M.ROC=ROC.curve(seq(0,1,by=.01))
plot(M.ROC[1,],M.ROC[2,],col=”grey”,lwd=2,type=”l”)
i can’t understand these two lines. Need your help .
did you run those lines ?
the first one creates a matrix with two rows, that will be used in the second to draw a graph, i.e. each dot of the curve is a (x,y) point, x beeing in row 1 and y in row 2
yes i run those lines but these lines not plotting a graph its just showing like x, y c ordinates nothing else. Why?
codes are missing?
Choosing a cutpoint in this manner is at odds with decision theory. Decision theory tells us that a cutpoint cannot be chosen without a loss/utility/cost function being specified.

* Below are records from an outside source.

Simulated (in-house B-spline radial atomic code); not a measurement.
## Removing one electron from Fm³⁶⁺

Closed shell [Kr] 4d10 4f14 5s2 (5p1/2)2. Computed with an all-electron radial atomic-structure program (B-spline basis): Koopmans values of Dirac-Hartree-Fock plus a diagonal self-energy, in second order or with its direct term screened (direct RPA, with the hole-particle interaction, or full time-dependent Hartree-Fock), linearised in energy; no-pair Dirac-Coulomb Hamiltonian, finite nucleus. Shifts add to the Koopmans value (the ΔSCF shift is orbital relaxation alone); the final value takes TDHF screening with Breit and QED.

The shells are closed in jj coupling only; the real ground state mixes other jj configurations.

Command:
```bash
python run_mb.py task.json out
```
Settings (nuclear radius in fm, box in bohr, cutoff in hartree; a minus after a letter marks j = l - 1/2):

Indeed. But this was not my point in this post. Actually, I mention decision theory in my course to mention that you can not get a decision ‘process’ that will give you noerror. You can easily get a decision rule that will give no False Positive, and you can get another decision rule that will give no False Negative. What I explain in my course is that any decision rule is somehow a tradeoff between the two types of errors, and indeed, it is related to some loss/utility/cost function. Based on a rule, you will get a cutoff point, but here, we would like to see what happens for all possible cutoffs. I guess your point can be related to my latest paragraph, where I mention that comparing ROC curve is not that simple, and again, it does where your focus is, which is the same as ‘it depends what your loss function is’.
I think this example will lull many readers to use cutpoints where that use will be inconsistent about what we know about optimal decisions. Decision theory shows that there is no single optimal cutpoint except in the unusual case that every subject has the same utility function and you know the function. ROC curves are only useful for onetime group decision making (“one size fits all”).
Perhaps I was not clear… my point is not ‘ROC curves are great’ or ‘ROC curves are useless’. My point was more ‘ROC curves exist and a lot of people use them’. Some students came back to me last week, asking ‘How do we interpret them?’. And the way I see interpretation is ‘if you want to discuss about a curve, first, we have to understand how that curve what plotted’. So I wrote a post to explain how those curves where plotted. ROC curves are based on the idea of using several cutoff points, and for each cutoff point, I see a Decision Theory problem, like ‘that point can be obtained for someone with a very specific loss or utility curve’. My course is not a course on theoretical statistics, but more a statistical toolbox for actuaries. And since the ROC curve is popular (for good reasons or not), I want my students to understand how this curve is obtained. And what could be the possible interpretations.
The fact that a lot of people are drawing ROC curves does not mean that they are useful for the intended purposes. ROC curves play absolutely no role in optimal Bayes decisions, which uses full conditioning and a loss function. Conditioning on X=x instead of X>x is consistent with using the available data. Incomplete conditioning such as X>x causes many artifacts and misinterpretations.
ROC curves exist and are used. Quite often they are used regardless of whether they are decision theoretically optimal due to ease of use, time constraints, and ease of explanation to the nonstat inclined.
If you have an alternative that you prefer please create a post as I would love to read more.
Thank you Arthur for the clear, easy to understand descriptions.
Again, the fact that they are used does not mean they are relevant or well understood. Understanding probabilities and checking their absolute accuracy (e.g., with nonparametric calibration curves) is more important in my opinion.
Thanks for the great post! I have two questions:
1. For the code: abline(v=seuil,col=”gray”), can I know where you defined “seuil”?
2. How you made the interactive sidebyside plot? The codes produce only static plots.
Thank you so much 🙂
sorry, ‘seuil’ is the French for ‘threshold’. I did type in French, and forgot to translate that part when I posted the code on the blog. I did change it in the text. And indeed, the code produces statics plot. You can use the animate package and a loop on s (here my loop was based on values from 100% to 40$, with 1% for each picture).
Thank you so much for the clarifications! I tried to use the animation package but failed to find the correct functions… Is it possible that you post the codes for the animation part? I am really interested in how it works 🙂 It is totally find if you prefer to make it private. Thanks in advance!
‘Sensitivity’, not ‘sensibility’!
ooops, thanks ! such a shame… Today was a busy and stressful day (promise, I will get back to the story which started a few days ago) .
Don’t worry Arthur, it’s not a shame, when you’re french you don’t notice the error 😉